A perfect Irish salmon dinner is perfect for cold Irish winter nights and for that matter, any other night as well.

I’ve used the salmon roulade recipe for more than a decade and find it suits for both lunch and dinner. It originated at a small country house in West Cork where seafood is plentiful and popular; serve it with Guinness and Malt Brown Bread. For a more substantial meal, you’ll find the poached salmon with tarragon-leek-butter sauce totally guilt-free; serve it with boiled new potatoes and steamed Savoy cabbage.



Walnut Vinaigrette 

3 tablespoons roasted walnut oil 

1 tablespoon canola oil 

1 tablespoon white wine vinegar 

Salt and freshly ground pepper to taste


3/4 cup mayonnaise 

2 tablespoons Irish whiskey 

1 pound fresh crabmeat 

1/2 teaspoon fennel seeds 

8 slices smoked salmon

3 cups mixed greens 

1 avocado, peeled, pitted, and cut into 8 slices 

1/2 cup chopped walnuts 

  1. Make vinaigrette. Combine oils, vinegar, salt, and pepper in a sealable jar; cover, and shake until blended. Set aside.
  2. Make roulades. In a small bowl, whisk together mayonnaise and whiskey. Stir in crabmeat and fennel seeds. Spread crabmeat mixture onto slices of salmon, roll up into cylinder shapes, and refrigerate for 15 minutes.
  3. To serve, divide mixed greens among four salad plates. Place two roulades and two slices of avocado on each and sprinkle with walnuts. Drizzle vinaigrette over greens and serve with soda bread.

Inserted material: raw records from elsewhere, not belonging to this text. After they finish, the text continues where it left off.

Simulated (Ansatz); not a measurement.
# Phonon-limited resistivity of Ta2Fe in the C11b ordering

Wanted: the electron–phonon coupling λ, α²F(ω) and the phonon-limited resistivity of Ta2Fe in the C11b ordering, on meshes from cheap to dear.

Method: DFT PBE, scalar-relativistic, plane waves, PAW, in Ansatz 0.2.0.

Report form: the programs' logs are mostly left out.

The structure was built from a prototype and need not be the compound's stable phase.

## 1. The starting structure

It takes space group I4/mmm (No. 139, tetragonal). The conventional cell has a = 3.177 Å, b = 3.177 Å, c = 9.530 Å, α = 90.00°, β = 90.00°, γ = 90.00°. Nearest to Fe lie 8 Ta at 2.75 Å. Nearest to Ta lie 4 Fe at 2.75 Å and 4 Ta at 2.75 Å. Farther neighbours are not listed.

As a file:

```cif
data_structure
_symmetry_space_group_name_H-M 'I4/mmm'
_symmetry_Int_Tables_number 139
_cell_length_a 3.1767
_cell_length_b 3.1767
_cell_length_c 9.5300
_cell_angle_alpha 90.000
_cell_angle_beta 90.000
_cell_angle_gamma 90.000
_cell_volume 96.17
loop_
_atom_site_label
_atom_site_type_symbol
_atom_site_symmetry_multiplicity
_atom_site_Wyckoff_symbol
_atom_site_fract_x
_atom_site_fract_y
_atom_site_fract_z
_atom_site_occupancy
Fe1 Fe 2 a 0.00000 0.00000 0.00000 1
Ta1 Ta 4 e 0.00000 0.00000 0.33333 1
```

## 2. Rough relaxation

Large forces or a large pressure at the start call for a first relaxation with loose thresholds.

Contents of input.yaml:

1 cup fine whole wheat flour, plus additional for sprinkling

1 cup coarse whole wheat flour or

1 cup each quick-cooking Irish oatmeal or oat bran

1/4 cup sugar

1/2 teaspoon baking soda

1/2 teaspoon salt

4 tablespoon unsalted butter, cut into small pieces

1 tablespoon barley malt extract (see Note)

3/4 cups buttermilk

3/4 cups Guinness stout

Softened butter for spreading

  1. Preheat oven to 375°F. Grease a 7-inch loaf pan and sprinkle with whole wheat flour.
  2. In a large mixing bowl, combine flours, oatmeal, oat or wheat bran, sugar, baking soda, and salt. With a pastry cutter or 2 forks, work in butter until mixture resembles coarse crumbs.
  3. Make a well in center, add malt, buttermilk, and Guinness, and mix with a wooden spoon to a porridge consistency. Do not overbeat. Transfer to prepared pan, sprinkle additional flour on top, and bake for 30 minutes.
  4. Reduce temperature to 325°F and bake for 30 minutes longer, or until a skewer inserted into center comes out clean. Turn oven off and let bread cool with door open for 30 minutes. Remove bread from pan and let cool completely on a wire rack before slicing. Serve slices spread with butter.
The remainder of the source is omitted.